(part one) (part two) (part three)
This originated as a small journal entry while in church. As I typed, it became a bigger post. In order to have discretion with your reading time I've cut it into three posts. Above is a link to the first part. Come by later to read the last!
When I came to the Honor Academy in Texas, my group leader asked me a question that changed my life. She asked me, "How do you view God more? As a friend, a dad, or a lover?"
I always referred God as a Father. She and I discussed how my relationship with my daddy is. He has his faults, but so do I. Mark Bell is a pretty good dad. Blessing me simply because he loves me, disciplining me when I need it, loving me because I'm his daughter.
My dad and I are also friends. Our thought processes are much the same. I'm also interested in much of the same things he is. (Jesus, math, logic puzzles, RPGs, and card games to name a few)
I believe this has given me a good starting ground on my view of God.
However, seeing Yahweh intimately is integral to a wholesome perception of Him.
I had never known an earthly lover though. At the time that question was posed, my inner response was "Ew! Gross."
I never knew Him as that, or looked to the Lord to fulfill my need for intimacy.
I did look other places. It's amazing to look back on my life and see how much the Lord has protected me from (as I mentioned in my post about sex.)
There is one experience I had that I remember every time I hear The More I Seek You by Zach Neese.
I was high-school aged, snuggled up with a guy, not fully realizing the danger I placed myself in.

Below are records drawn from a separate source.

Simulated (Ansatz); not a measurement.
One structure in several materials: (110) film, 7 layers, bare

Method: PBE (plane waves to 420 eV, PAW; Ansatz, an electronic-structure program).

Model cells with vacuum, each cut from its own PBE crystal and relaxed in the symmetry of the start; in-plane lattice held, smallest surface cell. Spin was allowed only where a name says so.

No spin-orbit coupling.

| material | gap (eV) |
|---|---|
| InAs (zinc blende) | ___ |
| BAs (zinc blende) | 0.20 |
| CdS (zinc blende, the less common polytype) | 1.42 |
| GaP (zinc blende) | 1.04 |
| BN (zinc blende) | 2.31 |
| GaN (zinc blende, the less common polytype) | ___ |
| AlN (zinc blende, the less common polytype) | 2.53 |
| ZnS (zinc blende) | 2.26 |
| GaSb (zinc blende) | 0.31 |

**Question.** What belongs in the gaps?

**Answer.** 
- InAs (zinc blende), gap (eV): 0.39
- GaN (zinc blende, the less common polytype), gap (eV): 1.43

I don't remember when or why. But I do remember his heart beat. I was leaned back against him. He was holding me in close. I could feel his heart beating through my back and it reverberating in my body.
And every time I sing these words,
I want to sit at your feet
Drink from the cup in your hand
Lay back against you and breathe,
Feel your heart beat.
This love is so deep,
It's more than I can stand.
I melt in your peace,
It's overwhelming....
I remember that sensation.
Following that meeting with my group leader, I asked God to be my lover. I want to be known and know Him intimately. I set plans to read books to earn this perspective.
I didn't need to.
He came and swept me off my feet as a free gift.
I still want to know Him. I want to feel His heart beat through my body. I want to be overwhelmed by His presence. I am His. He fulfills my need for intimacy.